Thursday, June 02, 2005

Here's an early script for the commercial I'd like to film this summer.

The scene is a summer barbeque. The host is at the grill serving up burgers, people are chatting and generally having fun. The camera pans to beside our host, where we see a grinning man in a suit, never taking his eyes off the camera.

Grinning Suit Man: Say, this is a pretty dull party you got goin' here!
Host: I don't know, everybody seems to be having fun.
GSM: Shut up! What this party needs is Lil' Chug Ems!

GSM holds up a Lil' Chug Ems, and throws it as hard as he can at the nearest party-goer. It bounces off his head and into hands. He is obviously slightly stunned

Party Guy: Ow! What the hell is... Jesus that hurt!

Looks in his hands at the beverage, and inexplicably opens the cork with his bare hands, with the help of some off-camera trickery. He takes a generous swig, and instantly forgets his slightly bleeding head-wound.

PG: Oh man! I am so not afraid of the police now!

Party Guy takes another healthy swig and promptly fall over backwards. GSM walks on camera, glancing momentarily at the passed out dude.

GSM: That's right kids, it's Lil' Chug Ems!

The scene switches to some kind of a kitchen/laboratory set, with three guys in lab coats standing around a flat of Lil Chug Ems. One of them is using some kind of a testing instrument on the liquid, one is wearing ridiculous glasses, the other has a clipboard/pen and is taking notes. GSM's voice can be heard.

GSM: Superbrother port specialists work extra hard, testing each batch to be sure that it'll deliver the kick you need to party hard.
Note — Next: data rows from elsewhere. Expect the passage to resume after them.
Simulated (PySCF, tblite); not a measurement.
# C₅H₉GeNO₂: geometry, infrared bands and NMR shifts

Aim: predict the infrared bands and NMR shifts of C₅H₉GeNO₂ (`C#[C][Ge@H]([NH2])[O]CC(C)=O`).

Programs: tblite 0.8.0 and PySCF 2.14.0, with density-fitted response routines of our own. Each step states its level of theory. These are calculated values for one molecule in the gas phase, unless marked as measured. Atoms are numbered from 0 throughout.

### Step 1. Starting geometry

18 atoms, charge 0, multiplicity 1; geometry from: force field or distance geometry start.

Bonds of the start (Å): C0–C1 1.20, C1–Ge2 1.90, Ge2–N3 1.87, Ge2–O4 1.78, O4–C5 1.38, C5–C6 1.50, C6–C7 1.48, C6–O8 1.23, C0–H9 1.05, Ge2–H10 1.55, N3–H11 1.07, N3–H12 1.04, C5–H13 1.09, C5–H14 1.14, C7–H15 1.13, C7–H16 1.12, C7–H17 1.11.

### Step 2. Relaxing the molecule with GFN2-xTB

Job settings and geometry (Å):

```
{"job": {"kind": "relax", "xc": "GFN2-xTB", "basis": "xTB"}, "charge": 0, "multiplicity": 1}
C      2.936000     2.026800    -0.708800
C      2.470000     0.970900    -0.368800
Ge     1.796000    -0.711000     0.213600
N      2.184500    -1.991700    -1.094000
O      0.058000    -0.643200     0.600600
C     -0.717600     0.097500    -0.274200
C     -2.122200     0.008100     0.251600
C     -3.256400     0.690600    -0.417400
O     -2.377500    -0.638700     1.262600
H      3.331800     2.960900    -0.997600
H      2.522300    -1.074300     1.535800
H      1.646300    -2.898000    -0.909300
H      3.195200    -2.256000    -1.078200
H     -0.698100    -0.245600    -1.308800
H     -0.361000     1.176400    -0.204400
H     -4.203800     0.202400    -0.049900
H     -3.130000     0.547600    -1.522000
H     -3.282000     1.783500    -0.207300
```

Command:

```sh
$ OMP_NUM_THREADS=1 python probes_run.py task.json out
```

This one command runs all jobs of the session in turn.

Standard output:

Glasses man: How does it look?
Instrument man: I dunno, purplish-brown?
Clipboard Man: Good enough for me. God, when's lunch?

Lunchboxes are pulled onto a table, each containing some cheap sandwich, an apple, and a Lil Chug Ems.

I'm tired, so I'm going to finish this script later. You can kinda get where I'm going with this though. Thoughts and sugestions are not only encouraged, but mandatory, as we'll prolly film a lot of this at the next barbeque.


At 2:01 PM, Blogger K-MAC said...

Frankly, I can't believe you missed this.


What more do you need?

At 9:08 PM, Blogger The Man In Japan said...

It'd be wicked cool if you could get the Beastie Boys to be the 3 lab-dorks. Or even facsimilies there-of. Is that even spelled right? And I'm an ENGLISH teacher?!

At 9:30 PM, Blogger Tay said...

Okay, the Beastie Boys would be rad, especially since the script calls for the scientists to break out in a fight immediatly after consuming their beverages.

As for ninjas, those are reserved for a forthcoming commercial for Ninpo Burgers, obviously.

At 8:48 AM, Blogger Cara-bellum said...

The Beastie Boys idea is kickin'. As for the ninja, perhaps just a super-quick ninja rolling / running / nin-ing through the background of every scene, or a fast subliminal-type ninja shot during the comercial. No explanation provided. Sort of a foretelling of things to come, if you will.

Mike, it's facsimiles and thereof. But I'll take an English teacher who demonstrates SCIENCE in his lessons (i.e., "how the universe might implode") over one who can spell any day.